Frequently Asked Questions

What does the “12% office delinquency” figure refer to?

The widely cited ~12% number refers to office loans in CMBS, not all office mortgages. Trepp reported the office CMBS delinquency rate reached 12.34% in January 2026, an all-time high in its dataset. Bank-held office loans are a different universe with different reporting and workout practices.

Does 12% delinquency mean 12% of office buildings are failing?

No. Delinquency is a loan-status measure, not a building-occupancy measure. Recent increases have been linked in part to “maturity defaults,” where loans fail to pay off at maturity because refinancing is difficult at higher rates or lower values, even if properties are still operating.

Why doesn’t CMBS delinquency translate directly into a banking crisis?

CMBS losses are first absorbed by bond investors through securitization structures. Banks can still be exposed—through direct loans, credit lines, or securities holdings—but CMBS distress is not identical to bank balance-sheet distress. Also, the path from delinquency to foreclosure can take about 14–18 months, spreading losses over time.

How can delinquency fall even if office stress is rising?

Because loan status can change through modifications and extensions. Trepp noted that the overall CMBS delinquency rate declined in February 2026 largely due to large matured office loans being modified/extended, which removed them from what counted as delinquent in the tally.

Is “extend-and-pretend” an accounting trick?

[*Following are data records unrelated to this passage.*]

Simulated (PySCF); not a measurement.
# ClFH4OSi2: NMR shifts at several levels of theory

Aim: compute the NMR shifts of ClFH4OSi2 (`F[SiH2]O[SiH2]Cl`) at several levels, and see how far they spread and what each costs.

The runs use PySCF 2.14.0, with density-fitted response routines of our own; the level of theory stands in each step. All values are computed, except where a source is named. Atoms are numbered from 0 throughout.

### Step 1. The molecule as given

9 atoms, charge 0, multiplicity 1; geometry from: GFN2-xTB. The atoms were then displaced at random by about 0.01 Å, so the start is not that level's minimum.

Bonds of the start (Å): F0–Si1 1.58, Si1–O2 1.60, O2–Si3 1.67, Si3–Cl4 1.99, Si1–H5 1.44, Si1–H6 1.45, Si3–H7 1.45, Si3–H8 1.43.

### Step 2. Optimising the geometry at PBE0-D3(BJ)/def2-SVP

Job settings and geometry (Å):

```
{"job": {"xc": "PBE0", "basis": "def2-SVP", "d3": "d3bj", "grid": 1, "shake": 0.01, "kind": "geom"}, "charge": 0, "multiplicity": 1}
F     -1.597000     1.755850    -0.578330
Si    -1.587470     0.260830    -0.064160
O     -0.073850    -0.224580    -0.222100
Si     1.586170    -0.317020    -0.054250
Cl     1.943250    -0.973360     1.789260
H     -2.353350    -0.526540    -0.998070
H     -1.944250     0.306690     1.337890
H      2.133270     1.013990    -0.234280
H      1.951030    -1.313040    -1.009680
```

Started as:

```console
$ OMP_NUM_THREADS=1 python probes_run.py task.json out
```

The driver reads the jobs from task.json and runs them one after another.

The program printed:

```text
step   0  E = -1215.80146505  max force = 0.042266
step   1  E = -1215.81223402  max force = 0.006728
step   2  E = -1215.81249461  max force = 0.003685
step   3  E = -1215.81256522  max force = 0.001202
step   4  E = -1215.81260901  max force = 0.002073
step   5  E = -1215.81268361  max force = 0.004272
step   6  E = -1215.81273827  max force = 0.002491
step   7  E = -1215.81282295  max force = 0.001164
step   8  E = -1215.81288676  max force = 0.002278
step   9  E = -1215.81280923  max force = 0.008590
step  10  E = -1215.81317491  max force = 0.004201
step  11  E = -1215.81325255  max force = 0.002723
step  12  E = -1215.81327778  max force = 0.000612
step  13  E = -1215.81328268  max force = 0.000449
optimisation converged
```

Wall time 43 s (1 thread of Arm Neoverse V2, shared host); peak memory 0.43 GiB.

It’s better understood as a workout strategy. Extensions can prevent forced sales and give owners time to improve leasing or stabilize cash flow. They can also delay loss recognition. The existence of extensions doesn’t prove deception; it shows lenders frequently prefer negotiated outcomes over foreclosure.

What changed with troubled debt restructurings (TDRs)?

In March 2022, FASB ASU 2022-02 eliminated the TDR accounting model for creditors and replaced it with a different framework and new disclosures about modifications to borrowers experiencing financial difficulty. Problem loans may still be modified, but the old “TDR” label is no longer the primary public marker.